Don’t give me credit

I have mentioned Veda Advantage previously. They produce a nice report on Australian credit demand on a quarterly basis. Today they released their latest report. For those who understand credit dynamics and its economic effects this report is very concerning.

Personal loan enquiries rose 2% year-on-year during the December quarter, the first sign of growth after 11 consecutive decreases since the January to March quarter of 2008. This latest rise comes after a 2.2% year-on-year fall in personal loan applications in the July to September 2010 quarter, compared to the same quarter in 2009. In the three months to the end of December 2010, the largest growth in personal loan applications came from New South Wales (4.4%) and Western Australia (4.3%). 

Consumer demand for credit cards maintained its upward trend rising 2.9% in the December quarter over the same quarter in 2009, following a 3.6% increase recorded in the July to September quarter compared to the same quarter in 2009.

Mr Luffman said the lift in unsecured credit is tempered with the drop in mortgage applications, now at their lowest point in eight years and below levels seen in the middle of the GFC.

Mortgage enquiries during the October to December quarter were down 16% over the same quarter in 2009 falling at a slower rate than the July to September quarter when applications fell 23.6% compared with the same quarter in 2009. This follows a 20% drop in the three months to the end of June, and a 15% drop in the three months to the end of March 2010.
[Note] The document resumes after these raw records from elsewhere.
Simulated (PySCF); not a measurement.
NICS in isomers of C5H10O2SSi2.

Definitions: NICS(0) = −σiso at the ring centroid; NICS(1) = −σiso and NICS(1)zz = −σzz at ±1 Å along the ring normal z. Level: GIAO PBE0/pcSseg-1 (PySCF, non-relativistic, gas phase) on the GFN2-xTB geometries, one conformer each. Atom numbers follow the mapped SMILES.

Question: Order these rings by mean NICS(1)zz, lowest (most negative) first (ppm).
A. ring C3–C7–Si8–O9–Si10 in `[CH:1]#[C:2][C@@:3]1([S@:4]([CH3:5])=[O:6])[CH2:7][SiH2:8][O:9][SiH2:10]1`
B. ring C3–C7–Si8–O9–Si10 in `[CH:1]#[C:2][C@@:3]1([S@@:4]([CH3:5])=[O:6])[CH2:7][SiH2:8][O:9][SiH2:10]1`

“Mortgage applications over the past two years appear to have been demonstrably impacted by the GFC – declining in late 2008 and then strengthening in 2009 during the Government stimulus** before winding back  in 2010. Overall, mortgage demand fell by more than 19% on average across the 2010 calendar year.

The rise is unsecured credit is worrying due to the previously mentioned state of credit card debt, and given the fall in other credit types this gives me the impression that people are taking on this type of debt to stay afloat. Hopefully I am wrong.

It must be noted that this report is demand for credit not credit issued, so some people may be making multiple applications but accepting just one (something that is bad for one’s credit score) making the actual data worse. Either way the overall demand for credit is down near the 2003-05 level. This is nowhere near enough to sustain the economy at previous levels of consumption and clearly explains what other cannot.

It must also be noted that new legislation on lending practices began as of January 1. We will have to wait for the next data release to see its effects, but I can’t imagine it will be positive.


  1. Yeah, it is likely that personal credit will initially rise to cover household obligations – bills, etc….credit to cover credit, effectively.

    Then delinquencies will start to tip up – bills, personal credit. But credit will keep going up.

    Then mortgages will start to show a tip up in delinquencies.

    Not good.


  2. Already I’m seeing too many credit card rejections at check out queues, in restaurants and petrol stations. And its’ more than one card that is rejected at a time. The grand display of rejection was 4 cards (by one person) declined at Big W in Neutral Bay.

    Does anyone (these days) say, “that’s enough for a while, I need to pay it off”? I think I understand what demand for credit really means, its not good.

  3. We are debt free and only use cash… where weird Gen X’ers.

    I kind of feel like we’re more like our grandparents that lived through the Great Depression.

    I wonder if attitudes to debt will change during the Great Recession?

    By the way apparently it is all over… well so says Alan Kohler on the ABC last nite… cool thank god fro Alan he has rock solid predictions!